All billfish migrate to find optimal waters for spawning and feeding, as most fish do, but we know very little about their spawning requirements. In order to better conserve and manage all billfish species, we have more work to do.
Blue marlin are known as epipelagic fish, meaning they live predominantly at the sunlit zone that exists from the surface to a depth of 200 meters. Here, they are top predators with only occasional dives into the deeper twilight zone. They play a critical role in maintaining the health and function of the open-ocean ecosystem, therefore characterizing their distribution and habitat use is vital for effective fisheries management. This is especially true as the oceans change on a global scale. How fish respond to such environmental changes likely varies from one species to another, so understanding the habitat preferences of different fish species, and the factors that shape those preferences, provides a more informed understanding of the management and conservation actions necessary to ensure a healthy population in the face of Earth’s changing climate.
A New Study
An eye-opening new study explored blue marlin habitat preferences and documented how the distribution of preferred habitat is shifting due to changing ocean conditions. The study was conducted by International Game Fish Association Great Marlin Race (IGMR) collaborators from Stanford University’s Hopkins Marine Station, including lead author Dr. Jonathan Dale. The research team analyzed an extraordinary dataset of 144 blue marlin tracks, many of which were collected by the IGMR’s tagging efforts as well as the earlier efforts at the Hawaiian International Billfish Tournament.

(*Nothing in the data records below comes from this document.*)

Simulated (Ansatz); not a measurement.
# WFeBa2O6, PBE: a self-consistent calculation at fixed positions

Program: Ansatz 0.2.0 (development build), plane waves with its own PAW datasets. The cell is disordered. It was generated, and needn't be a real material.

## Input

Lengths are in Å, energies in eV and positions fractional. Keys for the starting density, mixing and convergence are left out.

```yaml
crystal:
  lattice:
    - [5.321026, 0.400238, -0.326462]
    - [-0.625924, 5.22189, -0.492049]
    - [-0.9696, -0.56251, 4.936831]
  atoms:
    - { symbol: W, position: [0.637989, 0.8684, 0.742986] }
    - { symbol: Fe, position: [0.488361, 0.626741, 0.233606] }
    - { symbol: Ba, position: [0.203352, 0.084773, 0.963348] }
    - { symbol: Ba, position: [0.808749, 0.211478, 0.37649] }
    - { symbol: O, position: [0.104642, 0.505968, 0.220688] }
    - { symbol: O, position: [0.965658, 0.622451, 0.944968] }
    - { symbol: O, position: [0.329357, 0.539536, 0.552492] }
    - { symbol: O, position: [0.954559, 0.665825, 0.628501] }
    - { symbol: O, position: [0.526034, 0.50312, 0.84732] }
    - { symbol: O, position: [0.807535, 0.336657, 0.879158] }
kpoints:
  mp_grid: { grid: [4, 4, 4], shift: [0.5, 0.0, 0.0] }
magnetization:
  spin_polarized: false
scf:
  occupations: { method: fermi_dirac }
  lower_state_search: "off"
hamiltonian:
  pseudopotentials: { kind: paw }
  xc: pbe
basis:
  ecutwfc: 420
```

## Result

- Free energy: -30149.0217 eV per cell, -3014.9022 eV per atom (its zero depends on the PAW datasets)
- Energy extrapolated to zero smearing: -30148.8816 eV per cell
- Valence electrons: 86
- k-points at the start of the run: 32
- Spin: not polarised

This study took a complex statistical approach to estimate the habitat preferences of blue marlin across three ocean basins—the Atlantic, Pacific and Indian—by comparing tracked positions generated by an algorithmic methodology based on tag sensor data of tagged fish to local environmental conditions. Imagine following hundreds of blue marlin as they swim across the globe, then creating a list of all the ocean conditions they experienced over these long migrations. The study found the most important environmental factors to include sea-surface temperature, sea-surface height, dissolved oxygen concentration, ocean depth, and chlorophyll concentration.
Once the statistical model revealed those most important factors in determining where blue marlin spend their time, researchers were able to map these conditions across the entire globe. We know from previous studies that implement IGMR data that blue marlin are impacted by their environment. It’s been found that billfish behavior is not only influenced by local environmental conditions, but also by ocean-scale cycles such as El Niño/La Niña oscillations that impact temperatures and thermocline depths, resulting in distribution shifts in the Pacific. A previous article published by the Block Lab also found that La Niña conditions limited blue marlin migration southward across the equator in the Pacific Ocean.
Knowing that blue marlin are affected by their physical environments (e.g. temperature, low-oxygen levels), the research team, working together with their National Oceanic and Atmospheric Administration collaborators, built a database of habitat-preference conditions and examined how these variables affect blue marlin seasonally, as well as over a 16-year timeline. Results from the analyses show that the most suitable habitat ranged from 40 degrees N latitude to 30 degrees S, which was to be expected because this is the range where blue marlin are currently caught and targeted by anglers. Suitable habitat was found to be broadest north to south in the Atlantic, and spanned farther north than in the Pacific.
The eastern Pacific, along the west coast of North America, showed the broadest north-to-south extent of suitable habitat. Suitable habitat was also found on the western side of the Hawaiian Islands, but the western Pacific had smaller—and patchier—suitable habitat. The majority of the Indian Ocean was deemed suitable for blue marlin, but overall, the core habitat for blue marlin was typically distributed around the equator. Unfortunately, the researchers found that blue marlin habitat had a positive relationship with the global commercial-longline-catch index over the course of the study, suggesting that these fish might be vulnerable to extensive fishing pressure.
Perhaps the most important finding of the study was that suitable habitat as a whole is decreasing over time. The researchers estimated that 96 percent of the core blue marlin habitat experienced declines over the 16-year span of the study. Declines were found to be highest in the North Atlantic, the Indian Ocean, and the South Pacific regions east of French Polynesia and Japan.
Although the future outlook of blue marlin preferred habitat is changing, with equatorial waters becoming less suitable, all is not lost. The study also found that suitable habitat is increasing in some regions, occurring at the north and south edges of blue marlin range in the Atlantic and Pacific, especially in the North Pacific and Northwest Atlantic.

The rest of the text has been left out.